Barbarian attacks were becoming more threatening to Britannia and the population appealed to the Emperor Honorius for help. But Rome itself was under immediate threat from the Visigoths, who briefly entered the city in 410, carrying away much of its valuable possessions. After the Visigoths had already left Rome Honorius replied to the British that he was unable to help them at that moment and authorised them to take care of their own defences. No doubt he was optimistically expecting to send troops at a later time but in reality Britannia was no longer a province of the great empire to which it had been part for three and a half centuries.

Roman Londinium continued to be occupied but its population gradually dwindled until it gradually decayed and was eventually abandoned. In about 429 Germanus, Bishop of Auxerre, visited the town and reported that life continued as normal. During the early part of the century tiles were still being produced and therefore houses maintained to some extent. At least one house was occupied in 440 and still receiving supplies from the Mediterranean. Yet by the end of that century Londinium seems to have been deserted, and remained so for over 400 years until re-established by the Saxon King Alfred of Wessex.
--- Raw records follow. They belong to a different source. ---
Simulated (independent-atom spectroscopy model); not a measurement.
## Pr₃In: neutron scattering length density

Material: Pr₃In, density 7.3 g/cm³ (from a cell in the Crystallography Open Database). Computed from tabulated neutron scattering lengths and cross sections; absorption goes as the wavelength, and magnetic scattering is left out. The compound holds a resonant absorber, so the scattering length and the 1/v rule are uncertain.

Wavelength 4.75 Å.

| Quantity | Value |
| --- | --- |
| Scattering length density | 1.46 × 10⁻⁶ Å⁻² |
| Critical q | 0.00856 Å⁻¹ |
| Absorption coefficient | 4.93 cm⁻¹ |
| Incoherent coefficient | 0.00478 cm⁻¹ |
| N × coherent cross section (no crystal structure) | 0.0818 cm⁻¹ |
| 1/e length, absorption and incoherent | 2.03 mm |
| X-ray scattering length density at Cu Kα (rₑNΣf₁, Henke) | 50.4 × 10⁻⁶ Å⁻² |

Sources include: John Morris ‘Londinium – London in the Roman Empire’; Simon Webb ‘Life in Roman London’; Dominic Perring ‘Roman London’; Gustav Milne ‘The Port of Roman London’; Peter Marsden ‘Ships of the Port of London, First to eleventh centuries AD’

< Back to Roman London

The New River – Bringing fresh water to London

The population of London was increasing in the time of Queen Elizabeth I so it was necessary to look for new sources of water supply. An answer was found in the creation of the New River, bringing fresh water from springs in the Hertfordshire countryside, far to the north of the city. Over 400 years later it still supplies the capital with some of its fresh water.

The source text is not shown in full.